Monique Garcia ’22
Every year, a month is dedicated to celebrating Hispanic Heritage. From September 15 to October 15, people all around the U.S. celebrate the beautiful culture and diversity of Hispanics. The dates, while seemingly arbitrary, are intended to honor the independence days of various Hispanic countries, including Costa Rica, Nicaragua, Guatemala, Chile, and more.
Mercersburg has made a visible effort to honor Hispanic Heritage Month this year through dining hall foods and various events. Matthew Tavarez ‘22 said, “There are a few events planned for this month, such as teaching traditional latin dances and pop-up Horchata stands.” Faculty advisor of the Latinx/Hispanic Student Union, John David Bennett, listed events planned for the month: “A Latin beats dance with dance lessons, a fundraiser with Pulsera Project selling bracelets, various meals inspired by recipes provided by LatinX members of the Mercersburg community, and a few pop-up events [as mentioned earlier.”

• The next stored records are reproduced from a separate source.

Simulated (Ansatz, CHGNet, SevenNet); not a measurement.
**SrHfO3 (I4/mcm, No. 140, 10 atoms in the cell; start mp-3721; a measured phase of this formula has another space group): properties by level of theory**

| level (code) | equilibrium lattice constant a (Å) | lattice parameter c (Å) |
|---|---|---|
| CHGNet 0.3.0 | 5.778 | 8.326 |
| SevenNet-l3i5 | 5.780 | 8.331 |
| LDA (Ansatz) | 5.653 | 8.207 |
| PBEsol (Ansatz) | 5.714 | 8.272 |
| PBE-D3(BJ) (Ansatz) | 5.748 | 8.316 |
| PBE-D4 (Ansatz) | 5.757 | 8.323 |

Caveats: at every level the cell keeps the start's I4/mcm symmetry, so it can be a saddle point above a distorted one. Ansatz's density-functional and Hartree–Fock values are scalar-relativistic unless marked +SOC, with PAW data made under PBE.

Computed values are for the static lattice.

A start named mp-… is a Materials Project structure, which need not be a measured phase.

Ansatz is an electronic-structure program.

Manuel Ponce ‘23 said, “Back in my hometown, Union City New Jersey, everyone from all around the world would be informed about all the cultures in Hispanic Heritage Month. Being a Hispanic in Mercersburg Academy is hard because of the lack of support from the student body. I just wish that before I graduate I can tell myself that Mercersburg did justice to what Hispanics consider Hispanic Heritage Month.”
Sentiments amongst students are differing, and that may have to do with advertising of the events. Tavarez notes that these events are not as evenly spread out throughout the month as he had expected, but nonetheless students and faculty members have dedicated significant behind-the-scenes work to plan the events taking place in the second half of the month.
Matias Abarca Caldera, the leader of Mercersburg’s Latinx affinity space, said, “For me this month is something new because in my country this month is not celebrated as a Hispanic heritage month, but I find it is something spectacular.” He is glad to see that Mercersburg is trying to honor his heritage and the heritage of so many students on campus, and he thinks these efforts are instrumental in order to educate people and to help others feel included.
In a similar fashion to other students and faculty, Caldera is unaware of many of the planned events for this month. Caldera said, “I think the school should invite some Latino alumni to give a talk on this topic.” A panel would show current Hispanic students that they are represented in the alumni community, and they would be able to hear from individuals who were once in their shoes. Kevin Malo ‘24 said, “I would love to see cooking classes, more teaching moments, and general promotion of latin artists, cuisine, and social problems going on in the Hispanic community.”
Compared to where Mercersburg was three years ago, immense progress has been made and should be acknowledged. However, students generally feel that more can be done to honor and share their rich cultures with the wider Mercersburg community. Tavarez and Ponce both express that they would also love to see the celebration of their cultures normalized outside of this dedicated month. However, for right now, the best Mercersburg can do for Hispanic students, and every other minority group on campus, is to listen and respond to their needs and wants.